The process of creating a 3D volume involved combining individual slices into a unified 3D object. Various 3D volume render effects could then be applied to optimize the display of different materials within the scan, such as bone or soft tissue.
Work Paths from 3D Layers
A unique feature allowed users to convert the current rendering of a 3D layer into a Work Path via 3D > Make Work Path from 3D Layer. This could be useful for extracting vector-based outlines from 3D models for further manipulation in 2D.
Rendering and Performance Considerations
The rendering process in Photoshop transformed the 3D scene into a final, high-quality image. Different render settings determined how 3D models were drawn, with options ranging from quick previews to detailed final outputs. The Ray Traced render setting was known for its ability to produce realistic reflections and shadows.
Performance was a key consideration. OpenGL shadows provided improved rendering speed, and users could adjust Ray Trace rendering tile size based on their computer's specifications. For faster interactive work, draft resolutions were often used. The Render for Final Output setting was available for high-quality animations.
Cross-Sections for Internal Views
Photoshop's 3D capabilities also included the ability to create cross-sections. This feature allowed users to slice through a model and view its interior content. A planar cross-section could be created at any angle, and its position and orientation could be precisely controlled using the 3D Axis. This was invaluable for examining the internal structure of complex models.
Animation in 3D Space
While not its primary focus, Photoshop offered capabilities for animating 3D elements. Users could animate the position of objects or cameras over time by setting keyframes. This allowed for the creation of smooth motion effects and dynamic camera movements. The ability to tween transitions between render modes also contributed to animated sequences.

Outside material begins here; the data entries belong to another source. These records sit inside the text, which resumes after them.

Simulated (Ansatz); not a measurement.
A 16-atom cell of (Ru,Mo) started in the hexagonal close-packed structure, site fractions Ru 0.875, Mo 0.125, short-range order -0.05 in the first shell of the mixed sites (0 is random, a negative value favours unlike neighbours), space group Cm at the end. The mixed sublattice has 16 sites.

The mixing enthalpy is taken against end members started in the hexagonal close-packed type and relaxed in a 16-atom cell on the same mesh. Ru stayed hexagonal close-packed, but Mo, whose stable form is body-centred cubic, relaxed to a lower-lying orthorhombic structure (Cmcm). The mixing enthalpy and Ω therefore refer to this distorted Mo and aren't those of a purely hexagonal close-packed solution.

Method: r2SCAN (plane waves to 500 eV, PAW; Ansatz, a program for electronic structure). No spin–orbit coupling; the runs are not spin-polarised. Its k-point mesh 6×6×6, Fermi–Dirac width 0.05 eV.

The Evolving Landscape: Removal of 3D Features
It is crucial to reiterate that as of July 2024, Photoshop's legacy 3D features have been removed. Adobe's decision to phase out these tools was driven by several factors, including the evolution of specialized 3D software and the technical challenges of maintaining compatibility with modern operating systems and hardware. The removal process began with Photoshop version 22.5.
For users who continue to rely on these features, Adobe recommended using Photoshop 22.2 or earlier. They also offered a Technology Preview preference ("Deactivate Native Canvas") that could emulate the last known working state for 3D features, though this was a temporary measure.
While Photoshop's direct 3D modeling and rendering capabilities have been sunset, its strengths in compositing 3D elements into photographs remain. The principles and workflows learned from Photoshop's 3D past continue to inform and enhance digital art creation, even as dedicated 3D applications like Adobe Stager and Substance Painter take center stage for more complex 3D pipelines. The legacy of Photoshop's 3D tools, though no longer actively developed, represents a significant chapter in the software's history and its journey as a comprehensive creative suite.